Well, for a start, I really don't hate character (anyone who's read a book without any sense how to draw character will know how dull they are). I guess that was shorthand for books devoted to investigations of a certain type of character (how the educated middle classes see themselves and those around them?), again, caveats and handwaving, I think this is dull and (if importance is important, which is moot) is also unimportant (and probably self-important).

I'm not sure a person who isn't particularly interested in strongly character based novels necessarily hates humans tho (an accusation I saw above) - I quite like relatively flat characters put in unusual situations for instance, because it's exciting and exercises the imagination about what a human is far more, imo, than 500pp of involved agonising.

Also, I don't hate the 19th century novel (19th century novel as English Lit construct here - anyone who's looked through a bibliography of Victorian literature will know there was an awful awful lot of novels published, most of them forgotten by everybody I'd imagine, probably most of them really quite dull by any standards, even those of the time, and probably a handful of really weirdly bad, or perhaps even weirdly good, but hey, I ain't goin to search through them). I don't think we should be re-writing the 19th century novel now, unless it's an appropriation of genre for a reason.
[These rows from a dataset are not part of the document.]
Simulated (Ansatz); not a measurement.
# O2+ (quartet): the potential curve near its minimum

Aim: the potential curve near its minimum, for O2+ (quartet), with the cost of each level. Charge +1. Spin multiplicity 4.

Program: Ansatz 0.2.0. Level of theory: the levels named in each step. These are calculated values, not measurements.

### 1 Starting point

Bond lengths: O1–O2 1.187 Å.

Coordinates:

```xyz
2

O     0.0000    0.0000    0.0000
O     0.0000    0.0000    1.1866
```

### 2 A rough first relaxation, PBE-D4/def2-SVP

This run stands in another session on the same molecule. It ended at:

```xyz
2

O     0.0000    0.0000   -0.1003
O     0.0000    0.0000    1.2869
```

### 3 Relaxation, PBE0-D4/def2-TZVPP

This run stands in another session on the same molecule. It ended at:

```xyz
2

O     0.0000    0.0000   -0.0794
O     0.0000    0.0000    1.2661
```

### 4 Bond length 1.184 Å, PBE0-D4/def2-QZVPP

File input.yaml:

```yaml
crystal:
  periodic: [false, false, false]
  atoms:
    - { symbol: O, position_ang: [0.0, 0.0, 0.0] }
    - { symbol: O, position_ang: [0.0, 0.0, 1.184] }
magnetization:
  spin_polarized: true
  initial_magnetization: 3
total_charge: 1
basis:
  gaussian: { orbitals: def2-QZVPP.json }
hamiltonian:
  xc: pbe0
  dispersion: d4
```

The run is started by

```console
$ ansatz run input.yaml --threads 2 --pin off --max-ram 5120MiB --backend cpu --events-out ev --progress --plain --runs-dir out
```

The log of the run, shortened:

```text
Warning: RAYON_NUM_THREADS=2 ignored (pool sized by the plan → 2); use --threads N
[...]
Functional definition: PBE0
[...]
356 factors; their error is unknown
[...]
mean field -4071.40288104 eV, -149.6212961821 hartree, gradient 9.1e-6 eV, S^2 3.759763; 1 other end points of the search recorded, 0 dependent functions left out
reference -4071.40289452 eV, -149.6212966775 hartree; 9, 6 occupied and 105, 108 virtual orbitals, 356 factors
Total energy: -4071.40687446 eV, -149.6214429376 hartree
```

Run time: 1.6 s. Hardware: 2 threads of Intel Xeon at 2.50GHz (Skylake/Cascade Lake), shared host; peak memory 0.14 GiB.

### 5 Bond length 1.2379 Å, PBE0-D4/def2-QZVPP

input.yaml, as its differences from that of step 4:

Finally (god how boring this can be) I certainly didn't want to suggest a) I think this is all that is being published, although I do think the lack of money in the frontline publishing industry means a loss of abundance in Britain certainly. Nor did I want to suggest b) all mainstream lit pages do is review modern versions of the 19th century novel. There's probably vareity there, but when I see the sort of things they champion, and go on about quite a lot of the time, my eyes glaze over, and I don't really trust anything they write, and so I'd rather go elsewhere, somewhere less entrenched in the world of the people being reviewed.

Finally all that is irrelevant if something is good, but, you know, that's a whole other can of worms, and we're kind of back at the beginning.

I guess I was pleading for a demotion of serious literary fiction as a selling concept (the airport novel for the self-regarding if you like) not its abolition, just a bit of equivalence, for the lit press to open its doors a little, no, a lot to stuff that it doesn't already have a long tradition of reviewing, fewer reviews of a literary group, by a literary group for a literary group.

GamalielRatsey, Friday, 9 July 2010 16:17 (thirteen years ago) link

quite honestly I have been super happy for pretty much my entire life reading pulpy genre-bound science fiction and fantasy and the idea of reading most "literary" novels makes me want to scream

"Don't forget to bring a juggalo towel!" (HI DERE), Friday, 9 July 2010 16:19 (thirteen years ago) link

This reminds me of an artist who was up for the Tate prize a few years ago, Glenn Brown, who painted huge canvases of spaceships mostly cribbed from sci-fi novel covers. Ignoring the whole plagiarism angle, I think one of his points was why should 'good' painting be all about portraits and figures and human landscapes? Perhaps the stories suggested by his paintings could be just as moving and important. I'm a sci-fi lover myself but thought that was mostly bullshit because most people just don't give a fuck about giant spaceships or the stories behind them, and why should they?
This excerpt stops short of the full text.